Kevin Durant even said he is getting close to being one of the best shooters he has ever played with, outside of Stephen Curry and Klay Thompson, of course.

Playing with offensive machines like Durant, James Harden, and Kyrie Irving has led to some of the most effortless shots he has ever had to take. The big three draw so much attention on drives and by just being on the court that it has led to Harris consistently being open. 100% of Harris’s made threes have been assisted by just being open and making catch-and-shoot jumpers or by running off screens, pin downs, and dribble hand-offs for open shots.

Photo: Michael Gonzales/NBAE/Getty Images

On top of that, because Harris is such a knock-down shooter, it has created so much space on the floor of the big three to operate, creating accessible driving lanes off pick and rolls and isolation plays. Wherever he is on the court, he needs to be guarded, or someone will find him for a quick, easy three points. If that wasn’t enough, Harris is a fantastic cutter and driver, and when a defender isn’t paying attention or tries to fight over a screen, he cuts directly to the basket for an easy layup.

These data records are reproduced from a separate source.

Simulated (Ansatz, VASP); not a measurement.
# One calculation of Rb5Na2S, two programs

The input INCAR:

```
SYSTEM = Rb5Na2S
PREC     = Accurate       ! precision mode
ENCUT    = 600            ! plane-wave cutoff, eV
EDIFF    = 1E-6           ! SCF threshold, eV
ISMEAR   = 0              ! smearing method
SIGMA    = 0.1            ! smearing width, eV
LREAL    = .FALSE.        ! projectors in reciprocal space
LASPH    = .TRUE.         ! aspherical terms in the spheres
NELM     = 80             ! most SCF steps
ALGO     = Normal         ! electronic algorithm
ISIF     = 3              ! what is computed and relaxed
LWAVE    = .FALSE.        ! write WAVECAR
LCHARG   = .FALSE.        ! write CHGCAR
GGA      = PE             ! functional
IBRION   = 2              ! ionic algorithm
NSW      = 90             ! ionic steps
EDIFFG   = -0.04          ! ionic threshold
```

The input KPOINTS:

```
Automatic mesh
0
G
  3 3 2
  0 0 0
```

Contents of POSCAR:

Harris ranks 8th overall in Offensive Rating Per 100 Possessions at 129 amongst eligible players, and if you look at the non-bigs, he is just second behind only Joe Ingles. In a four-man combination lineup of Harris, Durant, Harden, and Irving, that has sadly just played 139 minutes together but has a Net (Per 100 Poss) for +16.8 points, which is the best on the Nets and can prove to be an offensive juggernaut of a lineup. To go even further with that, when you look at the best point differential of the Nets three-man combination, Harris is in each of the top five.

Harris has been the most consistent player for the Nets, playing in all 54 games and playing up to his new contract.
His value as a three-point shooter makes him deadly when on the court with the Nets stars by helping create space for them and capitalizing on the space the star makes for him, becoming so valuable to the Nets playoff, hopefully, Finals success.